Thursday, September 11, 2014

Remembering 9/11, Living in a Big World

About 3,000 folks died in attacks on New York City's World Trade Center and the Pentagon on this date, 13 years ago.

The death toll would almost certainly have been higher, if passengers and surviving crew of United Airlines Flight 93 had not attacked their hijackers. They died, probably because the Al Qaeda pilot deliberately flew into the ground.

Depending on their views, folks have commemorated the 9/11 attacks in many ways.

Some have declared that the attacks were justified, because America is a big meany. They usually express the idea in more sophisticated terms, of course.

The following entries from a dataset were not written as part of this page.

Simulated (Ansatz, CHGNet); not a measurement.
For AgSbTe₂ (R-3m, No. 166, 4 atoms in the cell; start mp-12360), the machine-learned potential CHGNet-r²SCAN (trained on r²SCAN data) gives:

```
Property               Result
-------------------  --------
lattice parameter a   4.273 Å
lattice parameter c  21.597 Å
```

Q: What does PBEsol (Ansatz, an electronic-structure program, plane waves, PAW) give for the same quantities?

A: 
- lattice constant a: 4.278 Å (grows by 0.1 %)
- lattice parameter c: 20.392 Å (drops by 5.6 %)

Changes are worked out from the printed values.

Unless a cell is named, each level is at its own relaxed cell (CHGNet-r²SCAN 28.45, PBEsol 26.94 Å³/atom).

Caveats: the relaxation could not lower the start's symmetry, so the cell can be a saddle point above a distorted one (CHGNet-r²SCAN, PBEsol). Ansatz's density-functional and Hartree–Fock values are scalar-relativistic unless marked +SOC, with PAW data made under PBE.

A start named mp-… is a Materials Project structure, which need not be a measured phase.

Others say that Muslims are to blame: all Muslims. Still others take the more sweeping view that all religion is to blame.

I think there is a tiny element of truth in 'all of the above.'

Al Qaeda's leader at the time, Osama bin Laden, almost certainly had sincerely-held religious beliefs: and chose American targets in response to this country's profound lack of fidelity to his brand of Islam.

I like being an American, and am still upset that so many folks were killed by religious fanatics. But I am not going to rant about folks who don't follow my faith: or those who do, and behave badly.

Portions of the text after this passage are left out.